Ethiopian Prime Minister Abiy Ahmed received the Nobel Peace Prize at a ceremony in Oslo, Norway, on Tuesday (10 December).
Abiy described the award as “a source of great pride and inspiration for Ethiopia and the broader region”, assuring that it would give a significant boost to his “commitment to the twin goals of development in Ethiopia and the entire continent”.
The 42-year-old Ethiopian leader recognised that the road ahead of his mission was fraught with “enormous challenges and expectations” against the background of the ongoing momentous changes in his country. “The immense task of building a pluralistic democracy based on respect for basic human rights and rule of law has begun in earnest,” he however assured.
“Our problems are far from being resolved. But with Medemer as our guiding philosophy, we are determined to ensure that Ethiopians are free from fear and want, that their hearts and borders remain open to new ideas and opportunities, and that, together, they shall overcome.”
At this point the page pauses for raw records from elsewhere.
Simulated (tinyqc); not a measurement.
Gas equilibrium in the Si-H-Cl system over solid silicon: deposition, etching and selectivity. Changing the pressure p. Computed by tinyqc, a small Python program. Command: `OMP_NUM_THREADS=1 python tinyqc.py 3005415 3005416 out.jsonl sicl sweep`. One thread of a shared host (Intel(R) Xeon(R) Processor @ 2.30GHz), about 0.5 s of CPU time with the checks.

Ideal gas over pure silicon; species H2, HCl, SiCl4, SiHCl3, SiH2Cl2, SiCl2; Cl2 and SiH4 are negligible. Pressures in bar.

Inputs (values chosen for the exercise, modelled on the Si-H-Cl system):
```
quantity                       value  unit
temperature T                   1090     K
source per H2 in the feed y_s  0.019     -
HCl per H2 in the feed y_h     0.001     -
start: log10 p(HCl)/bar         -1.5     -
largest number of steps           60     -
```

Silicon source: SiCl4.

The prime minister thanked the Nobel Committee for highlighting the cause of peace, justice and human dignity in the world.
Abiy Ahmed was awarded the 2019 Nobel Peace Prize for “for his efforts to achieve peace and international cooperation, and in particular for his decisive initiative to resolve the border conflict with neighbouring Eritrea.”
The Nobel committee said the coveted prize was also meant to recognize all the stakeholders working for peace and reconciliation in Ethiopia and in the East and Northeast African regions.
Abiy made peace with Eritrea President Isaias Afwerki last year that ended 20 years of the “no peace, no war” stalemate between the two countries, which fought a border war from 1998 to 2000 that killed an estimated 70,000 people from both sides. The two leaders have been praised for their vision, courage and statesmanship to end the war and bring about peace between their two countries.
Abiy said his horrifying experiences as a young Ethiopian soldier during the war informed his determination to seek the end of the conflict.
The Ethiopian leader said he accepted the award also on behalf of Eritrean President Isaias Afwerki, saying his goodwill, trust and commitment, were “vital in ending the two-decade deadlock between our countries”.